The formula is always the same, dear reader, you come home from a day of work and/or school, and you turn on the television to the news station and find that things are certainly less than ideal. There’s war, corruption, problems with politics and the economy, people are dying all over the world and even close to home. Yet, as bad as these situations may seem, there are still time for commercials for insurance, TV shows, cleaning products, food, and a barrage of other products and services. However, television is only one platform that we can access the media from, we also have computers, tablets, newspapers, the Internet, and other ways in which we find out what is going on in the world. But with all these platforms and means of expressing it, it begs the question as to what exactly the media is.
In his book Amusing Ourselves to Death Neil Postman established that the media is a force which is an aspect of every culture and is the means of knowing what exactly is going on. The means vary from culture to culture and include smoke-signals from Native Americans, drum beating from various African tribes, oral, writing, visuals, and any other means of communication. But to Postman, the first example of mass media came with the invention of the telegraph in 1850’s America; for the first time in history, people across wide swaths of distance could communicate within the same period of time and news quickly reached the other party with efficiency in communication unbeknownst to humanity.
Postman saw this as an advancement in communication, yes, but what it lost was what exactly it had to communicate, and the formality and prose that language delivered it in. Henry David Thoreau summed up the problem in his book Walden in saying:
"We are in great haste to construct a magnetic telegraph from Maine to Texas; but Maine and Texas, it may be, have nothing important to communicate .... We are eager to tunnel under the Atlantic and bring the old world some weeks nearer to the new; but perchance the first news that will leak through into the broad flapping American ear will be that Princess Adelaide has the whooping cough."

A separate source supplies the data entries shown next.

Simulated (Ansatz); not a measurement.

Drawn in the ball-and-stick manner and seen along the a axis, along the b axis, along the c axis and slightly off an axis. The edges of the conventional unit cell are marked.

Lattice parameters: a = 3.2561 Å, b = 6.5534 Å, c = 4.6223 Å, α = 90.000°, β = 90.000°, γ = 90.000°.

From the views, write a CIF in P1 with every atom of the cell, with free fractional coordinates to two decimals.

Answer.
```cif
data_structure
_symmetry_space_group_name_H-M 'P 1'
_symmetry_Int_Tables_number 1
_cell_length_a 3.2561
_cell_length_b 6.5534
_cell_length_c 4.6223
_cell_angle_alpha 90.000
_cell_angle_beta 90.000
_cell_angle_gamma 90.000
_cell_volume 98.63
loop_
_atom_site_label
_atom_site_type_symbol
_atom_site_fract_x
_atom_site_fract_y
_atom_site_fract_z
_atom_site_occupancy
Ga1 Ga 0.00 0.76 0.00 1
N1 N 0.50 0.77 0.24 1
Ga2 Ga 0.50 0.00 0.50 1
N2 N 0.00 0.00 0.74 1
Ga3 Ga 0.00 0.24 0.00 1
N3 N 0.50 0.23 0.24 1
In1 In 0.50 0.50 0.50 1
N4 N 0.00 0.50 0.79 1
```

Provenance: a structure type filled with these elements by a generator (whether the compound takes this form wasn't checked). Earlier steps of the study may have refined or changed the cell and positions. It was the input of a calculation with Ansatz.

Needless to say, Thoreau was right in describing the useless and hedonistic nature of our mass medium that has come to dominate our lives; and I do not use this term lightly.
Our lives have officially been defined by what is on the media and there is no way to escape it in the modern age. Everything we need to know is merely a push of a button away, all we need to know is on the news, regardless of whether it’s useful or not, and God help us if we lose our phones or if there’s no Wi-Fi. Yet, amongst all of the information that it has the potential to present us, of all the things going on in the world, it still finds the time to advertise countless commercials, regardless of how important the subject at hand may be.
In a poll taken by Nielsen, the average length of television commercial breaks lasted an average of 13 minutes and 25 seconds in 2009, but increased to 14 minutes and 15 seconds in 2013 on broadcast networks. The length was even higher on cable TV networks, reaching an astounding 15 minutes and 38 seconds; a little over half of the 30-minute program scheduled for each time slot. Not to mention that no matter how bad the story may seem, there is always a break for commercials and always a shift from the serious need-to-know to lighthearted product and service advertisements. One of the few times that there was a broadcast with no commercial interruptions was on the morning of September 11, 2001.
By having the news media littered with useless stories and commercial breaks that serve little to no purpose, the news has officially become overburdened with pandering coverage, insignificant courses of action, and has devolved to a point of where the news has become more filler than informational. By juxtaposing two stories together, the media has negated any value that either of those two stories may have had by placing them at odds with one another on a clustered schedule. After all, what better way to take away the tragedy of the Manchester bombing than by placing a video of a Shibe-Inu playing with a fidget spinner not more than ten minutes after the story about Manchester?
When it comes to objectivity, the media is also really picky about what it would like to present. Case-in-point: Brian Williams lying about being shot down in a helicopter in Iraq. Back in 2003, towards the beginning of the war with Iraq, the helicopter that Brian Williams was in was shot down with a rocket-propelled grenade with Williams inside of it. However, back in 2015, it was discovered that the story was a lie and that Williams was in a different helicopter, 30 minutes behind the one that got shot down. The story prompted an investigation by NBC and found Williams guilty of lying and received a six-month suspension and fell from the 23rd most trusted person in America, right down to the 835th spot.
This fact, plus many more shows that there is a lot that the media is not telling us, or that it does not want us to see. The media, unfortunately, has also proven itself to be a subjective manner, depending on who is expressing it. Some networks may have a political preference and choose to express information that only fits their agenda and may choose to leave out some information that they may not necessarily agree with. Certain stations either lean to the left or to the right, especially amongst bigger news names, and appeal to different audiences, but they still do not tell the whole truth. The media, paradoxically, is able to appeal to numerous amounts of people, but falls short when it comes to providing what is true, relevant, accurate, or useful.
The media has become so engrained into our lives that it is able to lie to us, divide us, and even provoke us into issues we shouldn’t really be too worked up over. It is an entity that casts a cold hand over us and stretches from everything to sports, news, and politics, to entertainment, education, religion, and other subjects. It is able to constantly shift and evolve forms, while still able to retain its volatile nature and its bombastic way of delivering what it provides. The concern of image, the quick deliverance of products, and its scarily scientific ways of measuring what it is we like to see is a scary reminder that no matter what we think, the media has made itself a part of our lives more than we’d like to admit.
As Neil Postman said it best:
“There’s no business, except show business.”